You arrange a meeting with an investment adviser at one of the investment banks. You drive up to a glittering new office building, and ask the guard which floor the investment firm occupies. Leaving the elevator, you walk into a luxurious office, featuring well-groomed youngsters scurrying madly and a chic receptionist, who asks who your meeting is with. She will also offer you coffee.

Your host arrives in one minute and the coffee in two. While you sniff it dubiously and wonder exactly what that is floating on top, the adviser will introduce himself and launch into light chitchat designed to put you at ease. What do you do? How did you come across us? Where did you park?

Coffee and pleasantries over, the first real question arrives: "How much money do you have to invest?" Ah, a few hundred thousand. Then she will ask about your appetite for risk.

Well-versed in market lore, you reply that you slaved to save that money, you want a diversified portfolio and don't want too much risk, maybe 20-30% in stocks. "What do you think?" you ask her.

She probably thinks it's time to expand your investments abroad, and that the investment bank believes in a big shares component because returns in other avenues arrangement low.

And then she surprises you: "Do you prefer to invest through a personal portfolio, or a mutual fund?"

You are surprised. You thought the whole reason to come to an investments firm is to build a personal portfolio that they'd manage for you. You can get into a mutual fund anywhere. You explain that.

But is that smart? You're sort of medium in scope: is a personal portfolio the best way to go?

What the leavers leave behind

If you examine the conundrum via fees, you'll learn that the fee for managing a personal portfolio runs between 1.5% to 2.5% of assets, generally, based on the size of the shares component. The fee in mutual funds can be as high as 4%. That's some difference. Yet in many cases, management of a personal portfolio turns out to generate lower yields, especially post-tax. Why?

The first reason is that almost all Israeli investors, 99% according to some experts, fear over-concentration of their portfolio and want diversification. If granny told you never to put all your eggs in one basket, then a mutual fund or ETF is more suitable for you.

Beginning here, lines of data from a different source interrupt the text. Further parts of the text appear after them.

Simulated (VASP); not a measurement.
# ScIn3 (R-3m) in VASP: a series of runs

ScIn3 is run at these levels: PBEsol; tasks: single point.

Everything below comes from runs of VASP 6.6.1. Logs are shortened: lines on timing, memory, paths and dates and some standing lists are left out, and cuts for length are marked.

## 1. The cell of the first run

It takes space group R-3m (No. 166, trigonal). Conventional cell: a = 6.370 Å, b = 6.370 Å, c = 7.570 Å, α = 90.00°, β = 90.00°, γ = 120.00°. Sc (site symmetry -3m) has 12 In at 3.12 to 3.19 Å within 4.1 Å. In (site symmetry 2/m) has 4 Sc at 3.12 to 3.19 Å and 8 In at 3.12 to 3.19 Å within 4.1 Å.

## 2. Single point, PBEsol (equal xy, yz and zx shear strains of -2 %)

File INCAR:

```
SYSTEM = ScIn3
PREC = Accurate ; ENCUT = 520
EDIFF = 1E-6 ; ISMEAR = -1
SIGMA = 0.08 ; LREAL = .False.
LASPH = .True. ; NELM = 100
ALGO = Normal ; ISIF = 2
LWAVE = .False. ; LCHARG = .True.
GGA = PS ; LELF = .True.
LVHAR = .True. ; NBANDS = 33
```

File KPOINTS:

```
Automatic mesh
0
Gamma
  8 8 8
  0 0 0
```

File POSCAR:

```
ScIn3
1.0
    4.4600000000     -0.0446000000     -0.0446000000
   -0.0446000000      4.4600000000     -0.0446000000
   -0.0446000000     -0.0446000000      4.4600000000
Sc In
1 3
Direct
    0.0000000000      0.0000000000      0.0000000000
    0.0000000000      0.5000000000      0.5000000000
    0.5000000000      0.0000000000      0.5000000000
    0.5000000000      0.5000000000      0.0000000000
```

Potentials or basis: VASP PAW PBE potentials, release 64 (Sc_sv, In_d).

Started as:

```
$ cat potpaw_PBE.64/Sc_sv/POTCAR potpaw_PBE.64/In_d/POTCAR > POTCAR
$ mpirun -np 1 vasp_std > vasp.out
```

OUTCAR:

The second reason is the more important one, and it has to do with tax. In the case of  personal portfolio, when you buy and sell shares yourself, you pay tax of 20% of your gains. Your portfolio manager will  try to play around with buying and selling to offset losses from gains, but that almost always winds up in tears, meaning, a fat tax bill.

On the other hand, you don't pay tax on gains from a mutual fund until the day you sell your units in the fund. The result is a significant tax benefit, and an effect of compound interest: the fund continues to invest the "deferred tax".

Insofar as tax is concerned, investment in a mutual fund is several times more efficient than a personal portfolio.

There is a third element, a small one, but it builds up. Each time a member sells his mutual fund units, he does it at a slightly lower price than paid by the next investor to join. The result is that redeemers leave a little money behind for the ones that stay. If you stay in a mutual fund for a long time, you gain a little extra, that builds up over time.

If you prefer to take the risk and invest in a handful of stocks, a personally managed portfolio is the thing for you. It can be the fastest way to make money, if you bet right. But it is the riskiest avenue. If like most Israelis you aren't enamored of risk, consider a mutual fund, despite the higher fees.

"After twenty years of experience, I can say that a personal portfolio is mainly an ego trip," remarked one veteran portfolio, and mutual funds, manager. "We pat the ego of the clients. It's nice, there's somebody to talk to, buy sell, and come Friday the client can boast to his friends that his portfolio manager bought this or that for him. But in practice they pay a lot of money and don't get particularly impressive returns. For the small, or even the medium investor, a mutual fund or ETF is the way to go."